R/SWIM.R
In spesenti/SWIM: Scenario Weights for Importance Measurement
#' SWIM: A Package for Sensitivity Analysis
#'
#' The \code{SWIM} package provides weights on simulated scenarios
#' from a stochastic model, such that a stressed model component
#' (random variable) fulfil given probabilistic constraints (e.g.
#' specified values for risk measures), under the new scenario weights.
#' Scenario weights are selected by constrained minimisation of the
#' relative entropy or Wasserstein distance to the baseline model.
#'
#' @details The \code{SWIM} (Scenario Weights for Importance Measurement)
#' package provides weights on simulated scenarios from a stochastic
#' model, such that stressed random variables fulfil given
#' probabilistic constraints (e.g. specified values for risk
#' measures), under the new scenario weights. Scenario weights are
#' selected by constrained minimisation of the relative entropy or
#' Wasserstein distance to the
#' baseline model.
#'
#' The \code{SWIM} package is based on the \emph{reverse sensitivity
#' framework} developed by (Pesenti et al. 2019) and \insertCite{Pesenti2021SSRN}{SWIM}.
#'
#' Consider the random vector \code{X = (X1,...,Xn)}. Let P
#' represent the probability measure under which all simulated
#' scenarios have the same probability. First, take the
#' approach of minimizing the relative entropy. Then, for a random variable
#' \code{Xi}, the package solves:
#' \deqn{min D(P | Q)}
#' subject to constraints on the distribution
#' of \code{Xi} under \code{Q},
#' where \code{D(P | Q)} is the Kullback-Leibler divergence
#' (relative entropy) between \code{P} and \code{Q}.
#'
#' The approach of minimizing the Wasserstein distance of order 2 proceeds
#' as follows: Let F be the distribution function of the random variable \code{Xi}
#' under \code{P}, then the package solves
#' \deqn{argmin_{G} W_{2}(G, F)}
#' subject to constraints on \code{G}, \code{W_{2}(G, F)} is the 2-Wasserstein distance
#' between \code{G} and \code{F}. The solution to the above minimisation problem is the
#' distribution of \code{Xi} under \code{Q}. The current implementation of the Wasserstein
#' approach is based on Kernel density estimation with Gaussian kernels.
#'
#' For both approaches, the scenario weights are then formed via the Radon-Nikodym
#' derivative \code{dQ / dP}. The weighting generates a model for which the joint distribution
#' of \code{(X1,...,Xn)} is stressed.
#'
#' Different elements of \code{X} can be understood as
#' inputs or outputs of a model. For example, consider a model
#' \code{Y = g(Z)} with input vector \code{Z = (Z1,...,Z(n-1))}.
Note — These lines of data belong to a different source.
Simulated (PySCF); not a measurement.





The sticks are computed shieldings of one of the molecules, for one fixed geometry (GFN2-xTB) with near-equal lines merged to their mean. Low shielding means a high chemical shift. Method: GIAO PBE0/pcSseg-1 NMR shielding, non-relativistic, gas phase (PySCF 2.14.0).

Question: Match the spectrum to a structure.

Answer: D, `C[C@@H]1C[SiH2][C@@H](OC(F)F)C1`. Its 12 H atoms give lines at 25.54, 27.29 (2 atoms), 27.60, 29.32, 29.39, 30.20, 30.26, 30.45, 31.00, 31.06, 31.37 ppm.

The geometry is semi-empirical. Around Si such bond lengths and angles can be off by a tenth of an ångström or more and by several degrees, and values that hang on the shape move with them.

#' One can then identify \code{X1 = Y} and \code{X2 = Z1,...,Xn
#' = Z(n-1)}. Subsequently, the user of the \code{SWIM} package can
#' stress the model output or any of the inputs, measuring the
#' resulting impact on the distributions of other variables.
#'
#' @section Stresses for Relative Entropy Minimization:
#' Scenario weights for the following stresses are provided:
#' \tabular{ll}{
#' \code{\link{stress}}\tab calls one of the functions below by
#' using \code{type}\cr
#' \code{\link{stress_VaR}} \tab for stressing the VaR
#' (\code{type = "VaR"})\cr
#' \code{\link{stress_VaR_ES}} \tab for stressing the VaR and
#' ES jointly (\code{type = "VaR ES"})\cr
#' \code{\link{stress_mean}}\tab for stressing means
#' (\code{type = "mean"}) \cr
#' \code{\link{stress_mean_sd}} \tab for stressing means and
#' standard deviations (\code{type = "mean std"})\cr
#' \code{\link{stress_moment}} \tab for stressing moments
#' (\code{type = "moment"})\cr
#' \code{\link{stress_prob}} \tab for stressing the probabilities
#' of intervals
#' (\code{type = "prob"}) \cr
#' \code{\link{stress_user}} \tab for user defined scenario weights
#' (\code{type = "user"}) \cr
#' }
#'
#' @section Stresses for Wasserstein Distance Minimization:
#' Scenario weights for the following stresses are provided:
#' \tabular{ll}{
#' \code{\link{stress_wass}}\tab calls one of the functions below by
#' using \code{type}\cr
#' \code{\link{stress_RM_w}} \tab for stressing the distortion risk measure (RM)
#' (\code{type = "RM"})\cr
#' \code{\link{stress_mean_sd_w}} \tab for stressing mean and
#' standard deviation (\code{type = "mean sd"})\cr
#' \code{\link{stress_RM_mean_sd_w}} \tab for stressing the RM, mean and
#' standard deviation (\code{type = "RM mean sd"})\cr
#' \code{\link{stress_HARA_RM_w}} \tab for stressing the HARA utility and RM
#' (\code{type = "HARA RM"})\cr
#' \code{\link{stress_mean_w}} \tab for stressing mean (\code{type = "mean"})
#' }
#'
#' @section A \code{SWIM} object:
#' A SWIM object is generated by applying a stress function subject to a relative entropy minimisation.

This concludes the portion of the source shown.